Court considers use of trading partner's trademark as AdWord
In SKA-DAN v Bredenoord A/S (Case V-52-11, October 24 2012), the Danish Maritime and Commercial Court has held that Bredenoord A/S' use of the trademark SKA-DAN as a Google AdWord was contrary to the Danish Marketing Practices Act.
From March 2010 to April 2011, SKA-DAN, a Danish company engaged in the leasing of dehumidifiers, damp measuring tools and generators entered into a lease agreement with Dutch company Bredenoord, whose line of business was the production and lease of generators. By way of agreement, SKA-DAN rented a variety of generators belonging to Bredenoord for the purpose of leasing the said generators to its own customers.
When conducting an internet search of its firm name in November 2010, SKA-DAN discovered that an advertisement for Bredenoord appeared as the second search result in Google with a link to Bredenoord's website - that is, Bredenoord had used SKA-DAN's trademark as an AdWord in Google's search engine. As a consequence, SKA-DAN immediately terminated the agreement and sued Bredenoord for infringement of its rights under the Danish Trademarks Act and the Marketing Practices Act. During the trial hearing, SKA-DAN waived its allegation regarding Bredenoord's infringement of the Trademarks Act.

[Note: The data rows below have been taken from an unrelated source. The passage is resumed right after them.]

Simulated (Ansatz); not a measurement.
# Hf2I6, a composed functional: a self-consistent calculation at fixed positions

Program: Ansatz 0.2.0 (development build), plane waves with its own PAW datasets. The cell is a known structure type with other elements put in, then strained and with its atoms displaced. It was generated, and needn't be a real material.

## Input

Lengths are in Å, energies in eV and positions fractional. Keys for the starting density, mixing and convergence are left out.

During the witness statements, it was revealed that Bredenoord's intention when using the SKA-DAN mark as an AdWord on Google was to gain a foothold in the Danish market, where SKA-DAN had a significantly better position than Bredenoord.
The Maritime and Commercial Court ruled that Bredenoord's conduct was contrary to Section 1 (disloyal conduct) and Section 18 (illegal use of a trademark/business identifier) of the Marketing Practices Act. In this respect, the Maritime and Commercial Court attached importance to:
- the existence of a cooperative relationship between the parties; and
- the fact that Bredenoord had attempted to acquire SKA-DAN's customers by using the SKA-DAN mark as an AdWord.
The court also stated that Bredenoord's marketing activities were not intended to promote the partnership with SKA-DAN but, rather, to generate more business for itself, as it had been doing business in Denmark for a relatively short period of time.
Bredenoord was ordered to pay a small remuneration of Dkr5,000 for the unauthorised use of SKA-DAN's trademark as an AdWord. The reason for such a small amount is that there had been only a very limited number of references to SKA-DAN (nine references) leading to the advertisement for Bredenoord.
During the closing statements, Bredenoord's lawyer attached importance to the fact that SKA-DAN's trademark did not appear in Bredenoord's advertisement on Google. It should be noted that, according to the case law of the Court of Justice of the European Union, the fact that a trademark appears in an advertisement is not a condition for infringement. This was also confirmed in Case V-0101-08 (November 17 2010) between Billedbutikken and Pixelpartner, in which the Danish Maritime and Commercial Court found that Pixelpartner's use of the keyword 'Billedbutikken' was contrary to both Section 4 (the substance of trademark rights) of the Trademarks Act and Sections 1 and 18 of the Marketing Practices Act.